India’s banking sector is set to receive a new safety net, as the Reserve Bank of India (RBI) unveiled a draft framework that would compel every regulated financial institution to install a kill switch for every artificial‑intelligence (AI) model it deploys.

The guidelines, released for public consultation, go beyond a single technical requirement. They mandate human oversight, transparent customer disclosure, a risk‑based tiering system, board‑level approval for high‑risk models, and tighter controls on third‑party AI providers.

A kill switch, in RBI parlance, is a mechanism that lets a bank instantly override, suspend or deactivate an AI model if it produces a harmful or erroneous output. The RBI insists the switch must be “immediately shut down” and operable by any authorized staff member, covering everything from simple spreadsheet calculators to sophisticated generative‑AI systems.

The draft also tackles automation bias—the tendency for bank staff to accept AI recommendations without independent judgment. For customer‑facing AI services, banks must clearly disclose that a customer is interacting with an AI system and must offer the option to switch to a human agent at any point. In this way, the RBI ties model reliability to both internal controls and external transparency.

A key feature of the framework is a risk‑based tiering structure. Each model must be classified by risk level, and that classification determines the intensity of oversight, validation and controls. The RBI requires the risk tier of each model to be reviewed at least once a year. Models that fall into the high‑risk category cannot be cleared by technology or risk teams alone; they must receive approval from the Risk Management Committee of the board.

For the first time, the RBI places AI governance at the board level. The draft calls for a board‑approved Model Risk Management Framework that covers all models, whether built in‑house or sourced from vendors. The board is responsible for setting the institution’s risk appetite for model risk, approving the tiering policy, and ensuring that the framework incorporates stress testing and scenario analysis.

The guidelines also take a firm stance on third‑party AI models. A regulated entity remains fully accountable for the outcomes of any model it uses, regardless of whether it was developed internally or purchased from a fintech or technology vendor. The RBI specifically flags supply‑chain risk arising from dependence on a limited number of AI providers—a concern that reflects the concentration of advanced AI capabilities in a handful of global companies.

Beyond risk classification, the draft introduces new requirements for explainability, bias and fairness. Banks must define explainability thresholds for all AI models, meaning they must be able to articulate in understandable terms why a particular output was produced. The guidelines also require that bias mitigation and fairness checks be part of the model validation process.

The draft framework is currently open for public comment. The RBI has not yet set a definitive implementation date, but the central bank has indicated that the rules will be rolled out in phases, with the most stringent requirements applied to high‑risk models first. Banks and other regulated entities are expected to begin preparing internal processes and documentation to comply with the new oversight and disclosure obligations.
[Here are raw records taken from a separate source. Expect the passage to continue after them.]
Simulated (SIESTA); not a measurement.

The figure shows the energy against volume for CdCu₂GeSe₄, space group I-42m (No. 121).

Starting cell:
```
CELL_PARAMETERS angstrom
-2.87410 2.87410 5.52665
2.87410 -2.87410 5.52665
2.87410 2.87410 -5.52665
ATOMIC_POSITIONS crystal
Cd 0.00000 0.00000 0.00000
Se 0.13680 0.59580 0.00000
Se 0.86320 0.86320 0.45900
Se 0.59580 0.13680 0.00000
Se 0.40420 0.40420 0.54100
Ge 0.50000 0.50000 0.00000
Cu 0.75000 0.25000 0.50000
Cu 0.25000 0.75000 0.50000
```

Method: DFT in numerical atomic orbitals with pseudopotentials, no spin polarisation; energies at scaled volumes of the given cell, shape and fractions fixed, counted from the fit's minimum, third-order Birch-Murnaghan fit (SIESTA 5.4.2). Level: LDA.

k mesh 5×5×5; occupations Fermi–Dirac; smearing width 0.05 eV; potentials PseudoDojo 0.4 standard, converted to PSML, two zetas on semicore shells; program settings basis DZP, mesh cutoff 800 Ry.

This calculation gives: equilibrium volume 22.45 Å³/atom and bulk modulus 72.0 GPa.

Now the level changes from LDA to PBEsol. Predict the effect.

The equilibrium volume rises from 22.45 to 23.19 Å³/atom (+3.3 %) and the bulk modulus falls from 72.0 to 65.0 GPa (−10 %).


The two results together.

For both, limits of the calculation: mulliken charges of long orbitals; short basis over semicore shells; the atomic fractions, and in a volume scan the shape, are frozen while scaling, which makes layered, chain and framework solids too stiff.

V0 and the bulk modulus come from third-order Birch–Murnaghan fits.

In summary, the RBI’s draft rules establish a kill‑switch requirement, enforce human oversight and customer disclosure, introduce a risk‑tiering system with board approval for high‑risk models, and tighten accountability for third‑party AI usage. The guidelines also mandate explainability thresholds and bias checks. The framework is still under review, and banks will need to adjust their AI governance structures to meet the new standards once the RBI finalizes the rules.